Homework Problems
Orbital Energy and Angular Momentum

1. Starting with the general expression for total energy of any orbit:

E = 1/2 m(GMm / L)2 (e2 - 1)      

show that this reduces to the simpler expression for an ellipse,

E = - GMm/2a

by inserting the value of L at an appropriate place in the elliptical orbit (either at perihelion or aphelion), and simplifying the resulting expression. You'll need the value of rperi or rap from the general ellipse equation, and the expression for vperi or vap, given in Lecture 6.

2. To send a space probe directly to the Sun, we would have to remove the angular momentum from its orbital motion.  Consider a space probe of mass 2500 kg, in circular orbit at 1 AU from the Sun.  The orbital speed of such an orbit (the same as Earth's speed) is about 30 km/s.
(a) What is the probe's orbital angular momentum, in kg m2/s?
(b) What is the minimum kinetic energy needed to lose this angular momentum, in J?
(c) Show that this is the same as the kinetic energy that would have to be added in order for the probe initially at 1 AU to escape the solar system. [Hint: The energy needed to escape the solar system is that needed to change its total energy to zero.]

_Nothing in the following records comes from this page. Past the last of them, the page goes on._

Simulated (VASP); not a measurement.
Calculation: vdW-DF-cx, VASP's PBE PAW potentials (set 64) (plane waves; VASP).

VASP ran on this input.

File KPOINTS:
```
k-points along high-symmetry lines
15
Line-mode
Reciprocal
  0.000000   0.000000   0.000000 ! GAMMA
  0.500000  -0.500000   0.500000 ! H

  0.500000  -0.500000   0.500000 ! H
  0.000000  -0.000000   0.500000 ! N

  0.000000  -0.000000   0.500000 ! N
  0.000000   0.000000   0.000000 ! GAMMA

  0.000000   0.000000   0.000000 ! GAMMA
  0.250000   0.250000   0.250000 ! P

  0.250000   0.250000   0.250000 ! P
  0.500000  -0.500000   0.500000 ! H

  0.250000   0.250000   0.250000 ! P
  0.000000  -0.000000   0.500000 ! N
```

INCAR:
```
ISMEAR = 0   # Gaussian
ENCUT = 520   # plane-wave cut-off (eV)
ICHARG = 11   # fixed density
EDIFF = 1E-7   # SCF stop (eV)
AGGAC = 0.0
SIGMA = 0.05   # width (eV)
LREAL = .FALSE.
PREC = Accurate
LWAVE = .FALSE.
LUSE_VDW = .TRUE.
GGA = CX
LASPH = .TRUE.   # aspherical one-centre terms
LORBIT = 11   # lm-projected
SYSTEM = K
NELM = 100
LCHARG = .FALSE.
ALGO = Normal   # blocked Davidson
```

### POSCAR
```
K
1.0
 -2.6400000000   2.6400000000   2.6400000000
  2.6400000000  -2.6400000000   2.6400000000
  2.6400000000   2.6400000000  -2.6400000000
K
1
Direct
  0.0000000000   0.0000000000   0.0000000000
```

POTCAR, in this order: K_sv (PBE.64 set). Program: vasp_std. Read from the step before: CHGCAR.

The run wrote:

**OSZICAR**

3. Investigate the energy of circular orbits as follows: Start with the expression for the effective potential, Ueff = L2 / 2mr2 - GMm / r. A circular orbit is one where the total energy is a minimum, so E = Ueff. Find the value of r (the radius of the circular orbit, call it r0) where Ueff is a minimum. Then calculate the ratio Ueff(r0)/U(r0) and show that it is equal to 1/2. This is a general result--the minimum energy orbit is one in which the total energy is 1/2 the potential energy (i.e. E = U/2).